An average nonprofit postal rate hike of 6.7 percent will take effect May 14, following approval by the Board of Governors of the United States Postal Service (USPS).

While rates within the subcategories will vary depending on sortation and automation levels, a new category of mail could double the cost to send some front-end premiums. Nonprofit periodicals will also get hit with a large hike.

Front-end premiums, like greeting cards and candles, were classified as Standard Mail but now all rectangular Nonprofit Standard Mail could be treated as either Not Flat-Machinable (NFM) or a parcel, which does not have a nonprofit rate.
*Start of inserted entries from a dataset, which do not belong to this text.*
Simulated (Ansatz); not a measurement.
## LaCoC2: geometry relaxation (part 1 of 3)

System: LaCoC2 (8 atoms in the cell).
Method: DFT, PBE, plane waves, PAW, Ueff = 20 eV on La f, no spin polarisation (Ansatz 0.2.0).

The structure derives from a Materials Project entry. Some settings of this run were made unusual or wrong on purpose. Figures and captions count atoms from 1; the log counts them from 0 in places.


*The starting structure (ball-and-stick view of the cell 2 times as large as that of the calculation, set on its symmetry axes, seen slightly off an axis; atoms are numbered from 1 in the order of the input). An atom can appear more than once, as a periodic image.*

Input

“I can’t say there are any surprises,” said Tony Conway, executive director of the Alliance of Nonprofit Mailers, regarding the new approved rates. He had called the Postal Regulatory Commission’s (PRC) decision consistent with the Postal Service’s move toward more shape-based rates.

“As typical with decisions by the Board of Governors, the revenue needs are pretty substantial, and the rate case change represents $450 million a month coming into the Postal Service,” Conway said. “With all decisions of these kinds, that really is a driving force pushing the governors to implement it because the Postal Service needs the revenue.”

In nearly every category of mail, the PRC recommended rate increases equal to or below the Postal Service’s request. The Postal Service had requested an average 8.9-percent increase for Standard Nonprofit mail, but the Board of Governors adopted the PRC-recommended average of 6.7 percent.

The commission also recommended a two-cent increase in First Class postage to 41 cents — while USPS wanted a three-cent hike — and post cards will jump from 24 to 26 cents, all of which were approved by the USPS Board of Governors.

Following 10 months of deliberations, including six meetings in the 22 days leading up to the final vote, the Board of Governors also requested the PRC reconsider its recommendations for three items: Standard Mail Flats, Non-machinable Surcharge and Priority Mail Flat-Rate Box. The board delayed new rates for periodicals, which includes categories for nonprofit publications, until July 15. Conway said he did not expect the PRC to drag out its reconsiderations until May, but be back to the USPS “in good order.”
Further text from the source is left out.